What is a succesful artist?

If you were looking for more blogging about learning styles, I will revisit. I just got too busy this week to research.

My idea of success when I was 25 and in the midst of graduate school is SO different than now.

I have often struggled with the gifts I have been given. For many years it was struggling with, "what can I do to make a living and still do what I love?". Then it was the typical questions of, "Am I good enough?" and of course thrown in there were the questions, "Will I ever get out of school?" and "Will I ever do anything with my art?" translated to be, "Will I be successful?". Of course the worlds idea of success and God's idea are two totally different things. My idea of success was to land a good teaching job right out of graduate school and to be showing in galleries and museums. I was headed there, I had the big commission jobs, I had gallery and museum shows, I had even started to get some national exposure. Then I took a side trip. Who would have known that side trip included being married and raising four kids, much less home schooling and NOT having a place to work in clay?

When I was in graduate school my first instructor said some things that really hurt at the time. Luckily he didn't change how I viewed things (unless determination to prove him wrong was a change). He told me, and I quote, " You cannot be a Christian and an artist at the same time, you have to choose." I still cannot believe that I just stared at him and had no answer. I think my only response was to shake my head no, and look at him with utter disbelief and walk away. How do you answer a statement like that? How is a person who already doubts her talents and gifts supposed to deal with the ideology of worldly instructors who are against everything she believes. Yet, those same instructors have such an impact on who we become. They can really make a difference on the opportunities that come our way and the encouragement we so desperately long for.

I guess he would look at my life today and say, "I told you so!". I don't feel like I failed though. I do some form of art every day and I really could care less if it is in a gallery or in my own home. It is more about the NEED to create than who is looking at it. If I can create something for a friend and give them some beauty in their day, that is enough. So... I am successful according to those standards. I have succeeded!!

2 comments:

Paula B. said...

Bravo! I agree -- the creative process is essential for my own mental/emotional balance.

While a wife & mother can express creatively in numerous ways throughout the day in things like meals, home decor, even home atmosphere...none of that stays 'done'. Creating something that looks lovely and stays 'done' is part of the drive of my creative muse, I think!

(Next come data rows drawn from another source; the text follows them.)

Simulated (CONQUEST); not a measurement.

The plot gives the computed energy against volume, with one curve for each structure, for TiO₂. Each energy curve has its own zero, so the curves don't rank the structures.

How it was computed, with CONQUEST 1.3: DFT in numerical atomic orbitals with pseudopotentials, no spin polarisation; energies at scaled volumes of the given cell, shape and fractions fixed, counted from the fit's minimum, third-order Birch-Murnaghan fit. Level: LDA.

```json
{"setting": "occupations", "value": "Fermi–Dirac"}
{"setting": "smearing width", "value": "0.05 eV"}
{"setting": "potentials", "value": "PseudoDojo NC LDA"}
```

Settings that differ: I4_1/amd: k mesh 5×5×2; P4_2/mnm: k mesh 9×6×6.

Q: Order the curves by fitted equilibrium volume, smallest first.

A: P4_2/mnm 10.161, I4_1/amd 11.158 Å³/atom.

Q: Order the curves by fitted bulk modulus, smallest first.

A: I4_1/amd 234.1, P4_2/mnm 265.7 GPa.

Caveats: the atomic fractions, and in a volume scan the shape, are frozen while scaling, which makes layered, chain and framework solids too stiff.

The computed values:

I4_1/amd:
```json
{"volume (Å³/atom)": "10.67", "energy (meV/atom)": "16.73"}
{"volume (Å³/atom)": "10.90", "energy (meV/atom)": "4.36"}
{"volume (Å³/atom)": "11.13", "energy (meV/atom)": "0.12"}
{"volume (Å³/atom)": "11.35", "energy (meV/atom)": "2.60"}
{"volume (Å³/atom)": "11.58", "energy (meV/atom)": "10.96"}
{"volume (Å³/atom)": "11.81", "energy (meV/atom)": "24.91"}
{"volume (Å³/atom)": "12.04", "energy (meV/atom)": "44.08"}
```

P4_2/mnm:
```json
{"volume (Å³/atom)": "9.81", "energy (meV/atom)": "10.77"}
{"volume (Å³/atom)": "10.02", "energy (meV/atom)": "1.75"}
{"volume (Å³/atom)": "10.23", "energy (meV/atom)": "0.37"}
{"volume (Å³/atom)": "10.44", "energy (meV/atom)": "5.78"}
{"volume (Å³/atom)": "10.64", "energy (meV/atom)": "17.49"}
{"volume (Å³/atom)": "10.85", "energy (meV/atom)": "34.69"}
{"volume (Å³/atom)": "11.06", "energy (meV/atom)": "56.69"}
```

And what a horrible thing to be slapped with by your art instructor! The vain philosophies of the world have always held Christ in contempt and derision, unable to see the truth and held captive by the 'gods' of their own making. I feel pity for him and am thankful that God girded you up to withstand the lies that demanded compromise or abandonment of your faith.

Busy Mama said...

I LOVE your work - WOW - I will be back to your shop - it is beautiful!!!